Kendi, who founded the Center for Antiracist Research at Boston University in June, and The Globe's new editorial page editor Bina Venkataraman met via email during last summer's racial protests. On Tuesday, the two announced plans to reimagine historic anti-slavery journals for the modern digital audience.

Inspired by pre-Civil War abolitionist newspapers, the duo is set to launch The Emancipator in the spirit of social reformer William Lloyd Garrison's legendary The Liberator. (Religious organization Liberty Counsel, best known for engaging in litigation related to Christian values, had trademarked "The Liberator" to title its newsletter.) Kendi and Venkataraman's The Emancipator is the resurrection of the American Anti-Slavery Society's leading newspaper that ran for 18 years, which historians believe was the country's first publication dedicated to abolition.

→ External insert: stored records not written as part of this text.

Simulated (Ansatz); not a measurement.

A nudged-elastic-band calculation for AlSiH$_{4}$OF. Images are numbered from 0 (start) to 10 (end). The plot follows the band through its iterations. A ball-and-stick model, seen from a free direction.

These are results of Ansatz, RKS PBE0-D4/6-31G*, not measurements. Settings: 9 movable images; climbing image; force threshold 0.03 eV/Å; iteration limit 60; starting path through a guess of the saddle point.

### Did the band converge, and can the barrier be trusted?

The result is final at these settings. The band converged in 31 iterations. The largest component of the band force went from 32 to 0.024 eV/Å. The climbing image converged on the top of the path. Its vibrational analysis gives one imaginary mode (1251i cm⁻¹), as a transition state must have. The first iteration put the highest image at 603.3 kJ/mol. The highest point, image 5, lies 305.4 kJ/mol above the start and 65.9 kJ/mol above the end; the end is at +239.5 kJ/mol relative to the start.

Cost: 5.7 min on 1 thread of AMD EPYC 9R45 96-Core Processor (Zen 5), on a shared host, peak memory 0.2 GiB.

Expected to start this summer, The Emancipator will become an online platform and microsite of BostonGlobe.com, accessible for free—unlike the newspaper's main webpage, which requires paid subscription. Backed by both of the big Boston institutions and the pair's generous seven-figure budget, the joint venture is also seeking philanthropic funding from foundations and individuals.

The self-described mission is to "reframe today's national conversation on racial justice" through multimedia content from written and video op-eds to data visualizations to virtual conversations. Boston University students from the College of Communication will be able to contribute material alongside community voices. Invoking the past, The Emancipator will also feature abolition-era editorials, annotated by academics for relevance to contemporary public discourse.

As phrased by The New York Times, the initiative intends to revive the traditional generation of media that "predates the formal division of news and opinion in 20th-century American journalism," thus blending reportage with editorial.

Amid the national scramble for editorial hires, the project will employ of two editors-in-chief to lead the newsroom: one with more academic bent and one with more journalistic inclination. The position based at Boston University is listed at "Grade 52" salary, which sets the leadership role's maximum wage at $228,000, according to the university's Human Resources compensation policy.

For the visionary EICs, the founders said they've had preliminary conversations with CBS News correspondent Wesley Lowery and Errin Haines of nonprofit group The 19th, which serves as the model for The Emancipator.

The endeavor will be supported by an inaugural advisory board of prominent pundits, including the New York Times Magazine writer Nikole Hannah-Jones who created the now-debunked revisionist 1619 Project.

In an interview with The New York Times conducted Thursday, the Boston University talking head said that journalists should be the ones tasked with redefining what "racism" means based on "evidence."

The New York Times questioned whether the word should be "reserved for Nazis and Klansmen," used with extreme caution given that the term carries such power, or applied to day-to-day "features of American justice."

"In our time, slavery has become racism," Venkataraman told BU Today, which is is published by the university's communications office. "Antiracist ideas, debates, commentary, and solutions are needed now as much as anti-slavery commentary and ideas were needed to help bring about the end of slavery in the United States."